Jon's "video games" were the pop and water vending machines, and here was an opportunity!

"Jon! if you're REALLY good, we can play the water game after we get pizza. Want to?!"

"YES! YES! HOW DO WE PLAY IT?!"

"First, you have to use your inside voice for the rest of the trip, and eat all of your pizza using good manners. Can you do that?"

"Yes, yes, I'm so excited," he said in an excited whisper.

I've never seen him eat so politely, and not a peep out of him. He just sat wide-eyed, staring at the "water game." When he was done I slid two quarters across the table to him.

"Are you ready to play the water game? You've been so good!"

"YES," he bellowed, followed by a whispered, "I mean, yes."

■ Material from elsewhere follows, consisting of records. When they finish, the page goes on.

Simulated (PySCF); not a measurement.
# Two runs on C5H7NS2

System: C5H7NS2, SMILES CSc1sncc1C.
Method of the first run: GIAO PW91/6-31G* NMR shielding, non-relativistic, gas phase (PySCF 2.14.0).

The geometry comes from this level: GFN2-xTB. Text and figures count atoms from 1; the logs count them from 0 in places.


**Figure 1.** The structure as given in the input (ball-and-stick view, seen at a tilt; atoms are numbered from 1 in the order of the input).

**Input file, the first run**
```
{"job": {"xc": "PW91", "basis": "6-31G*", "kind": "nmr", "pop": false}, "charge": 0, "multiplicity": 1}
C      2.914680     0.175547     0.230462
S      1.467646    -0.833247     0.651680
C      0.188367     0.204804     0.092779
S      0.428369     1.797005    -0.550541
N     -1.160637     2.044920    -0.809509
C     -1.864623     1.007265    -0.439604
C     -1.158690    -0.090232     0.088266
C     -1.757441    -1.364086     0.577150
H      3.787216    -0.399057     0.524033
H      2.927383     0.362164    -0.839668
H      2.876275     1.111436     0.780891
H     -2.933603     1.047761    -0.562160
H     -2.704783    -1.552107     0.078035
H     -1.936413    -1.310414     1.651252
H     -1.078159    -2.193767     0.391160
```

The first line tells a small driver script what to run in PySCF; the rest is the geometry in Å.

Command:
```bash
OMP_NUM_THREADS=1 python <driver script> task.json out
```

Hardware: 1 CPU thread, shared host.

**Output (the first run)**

Off we went. Jon put in his quarters, giggling like a fiend, pushed D3, and down came the water.

That was probably the best fifty cents I have ever spent.

"IT CAME DOWN TO THIS PUSHER DOOR! CAN I HAVE IT? I GOT ONE, MOM! CAN WE TAKE IT HOME? I CAN PUT A STRAW IN IT!"

"Yes, honey, you can. Jon, how have you never seen this thing? We sit right by it every time we're at Costco. What do you do when you're in the cart and Mommy's buying stuff?"

"I just look at you, Mom. You're pretty."

Tears in my eyes at the food court! (And they weren't from smelling the stinky onion cranker.)
That little lunatic is such a sweetie pie, I bet I gave him a thousand kisses on the way out the door.

Sunday, April 3, 2011

I don't know where you are, but it's GORGEOUS where I am today, so we went outside. In a matter of two hours we (and by "we" I mostly mean "Jon"): Played with bubbles, played on the swing set, cleaned out the dog kennel, had our first tricycle-into-the-parked-automobile collision, played hockey (with a redneck hockey puck), nearly impaled the dog with a pitch fork, got scratched by the cat three times and rounded the morning out with a picnic.

Playing outside at our house pretty much always includes bubbles, Jon's NUTS about bubbles. In anticipation of this beautiful day, I bought a gigantic jug of bubbles and one of those bubble guns with a propeller on it. You'd be amazed at how much bubble solution you can burn through with one of those bad boys.

After bubble fun was over we headed for the swing set for the first time this year, and lo and behold! Jon's legs are long enough to reach the ground. I may never have to push a swing again. Jon was pretty psyched about being "gatnormous" as he put it.

"MOM. Lookit my legs! Them go all the way to the ground! I'm gatnormous!"

The bubbles and swing set time had gone off without a hitch and I was starting to feel pretty confident that maybe Jon was getting to the point that I could try to get some things done outside while he played and we wouldn't have a catastrophe of one kind or another.

So I thought I'd clean out the dog kennel. Which involves a hose. And a pitchfork. What the hell was I thinking?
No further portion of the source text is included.